America’s closest ally in the Persian Gulf Saudi Arabia also could be its toughest challenge in building support for a military attack on Iraq.
Saudi resistance, spelled out in comments Sunday by a senior Saudi official, complicates U.S. efforts to get full cooperation from countries in the region at a time when Secretary of State Madeleine Albright was arriving to consult on the standoff between the United Nations and Iraq.
“Saudi Arabia will not allow any strikes against Iraq, under any circumstances, from its soil or bases in Saudi Arabia, due to the sensitivity of the issue in the Arab and Muslim world,” the Saudi official told The Associated Press, speaking on condition of anonymity.
Even U.N. Security Council approval of an attack would not change the Saudi position, the official said.
The United States has plenty of fighter jets and troops afloat in the Persian Gulf, but it relied heavily on Saudi and Turkish bases during the 1991 Gulf War.
These days, Turkey, too, is reluctant to allow itself to be used as a launching pad. Ankara announced Sunday it would send Foreign Minister Ismail Cem to Baghdad to help negotiate a diplomatic end to the standoff over U.N. weapons inspections.
Iraq has been sparring with U.N. inspectors and the United States over access to suspected weapons sites, and U.S. calls for military strikes have been getting louder in recent weeks.
Bill Richardson, the U.S. ambassador to the United Nations, said Sunday that he has received commitments from two countries to publicly support the United States should it decide to attack Iraq.
“The United States will not be alone,” Richardson said during a world forum in Davos, Switzerland. He refused to identify the countries.
The U.N. inspectors must certify Iraq has destroyed all of its weapons of mass destruction before the U.N. Security Council will lift tough economic sanctions imposed after Iraq invaded neighboring Kuwait in 1990, prompting the Gulf War. The Security Council insists on unfettered access for its inspectors; Iraq contends access to some sites, including presidential palaces, would violate its sovereignty.
Albright explained America’s position Sunday night in talks with the emir of Kuwait, Sheik Jaber al-Ahmed al-Sabah.
State Department spokesman James P. Rubin said Albright told Kuwaiti officials: “The United States stood with you when Saddam Hussein attacked you seven years ago; the United States stands with you in the face of Saddam’s threat today.”

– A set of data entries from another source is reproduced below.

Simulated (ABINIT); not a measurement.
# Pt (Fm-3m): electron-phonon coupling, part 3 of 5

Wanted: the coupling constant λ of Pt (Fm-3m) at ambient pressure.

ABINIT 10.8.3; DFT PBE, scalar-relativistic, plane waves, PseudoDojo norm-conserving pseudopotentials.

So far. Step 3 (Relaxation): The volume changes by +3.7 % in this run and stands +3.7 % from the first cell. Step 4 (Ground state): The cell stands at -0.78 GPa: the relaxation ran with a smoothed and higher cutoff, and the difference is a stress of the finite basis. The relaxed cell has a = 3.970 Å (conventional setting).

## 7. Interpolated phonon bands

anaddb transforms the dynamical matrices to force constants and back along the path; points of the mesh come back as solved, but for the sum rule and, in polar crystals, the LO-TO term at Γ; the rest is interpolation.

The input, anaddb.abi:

Rubin said Albright believes she has “the 100 percent support” of the government of Kuwait.
She was to consult today with leaders of Saudi Arabia and Bahrain, then fly Tuesday to Egypt.
The United States has more than 4,000 troops and dozens of warplanes at bases in Saudi Arabia. Saudis, however, have been increasingly uncomfortable about their close ties with Washington since the June 1996 bombing of a U.S. military barracks in eastern Saudi Arabia. Nineteen American servicemen died in the attack, blamed on Muslim extremists.
U.S. bases in Saudi Arabia and Turkey were used extensively during the Gulf War, when an American-led coalition drove Iraq out of Kuwait. But the last U.S. missile strike against Iraq - a 1996 attack to punish President Saddam Hussein for sending troops into a Kurdish “safe haven” in northern Iraq - was launched from U.S. warships in the Persian Gulf.
Today, the United States has more than 24,400 troops aboard two aircraft carriers, the USS George Washington and the USS Nimitz, and their escort ships in the gulf. About half of the 342 warplanes in the gulf also are sea-based.
To many in the Arab world, a military strike on Iraq seems pointless, given that Iraqi citizens already are struggling from the seven years of economic sanctions. There also is distrust of Washington for its unwavering support for Israel.
“All Arabs, with one voice, should say to America, ‘enough,”’ said the Al-Ittihad daily in the United Arab Emirates. “If Saddam abused international law once, Israel has done it 100 times.”
Others say an attack on Iraq may be designed to divert attention from the sex scandal surrounding U.S. President Clinton.
“If Clinton’s administration is suffering a crisis because of his involvement in a sex scandal, 20 million Iraqis suffering under seven years of United Nations sanctions should not have to pay,” said the Emirates’ Al-Bayan daily.
There were several calls Sunday from for a non-military solution to the latest standoff:
Iranian President Mohammad Khatami urged the 55-nation Organization of the Islamic Conference to try to resolve Iraq’s dispute with the United Nations peacefully, state-run Iranian radio reported.
Egyptian Foreign Minister Amr Moussa told Associated Press Television in Davos that Egypt and other Arab countries were seeking a political solution. “I am not optimistic, but I would say I am hopeful,” he said.
Qatar’s Al-Rayah daily called for demonstrations against Albright’s visits to gulf capitals, something unheard of in the conservative region.
“We feel sorry that we haven’t heard of one Arab demonstration greeting Albright with placards carrying the word “no,” the Arabic-language paper said.
Russia, too, is working toward a nonmilitary solution, sending envoy Viktor Posuvalyuk to Baghdad for his second attempt at a negotiating a solution in less than a week.
France said Sunday it will send a top diplomat to Baghdad within 48 hours to “warn Iraq” about the risks it faces by not complying with U.N. weapons inspections.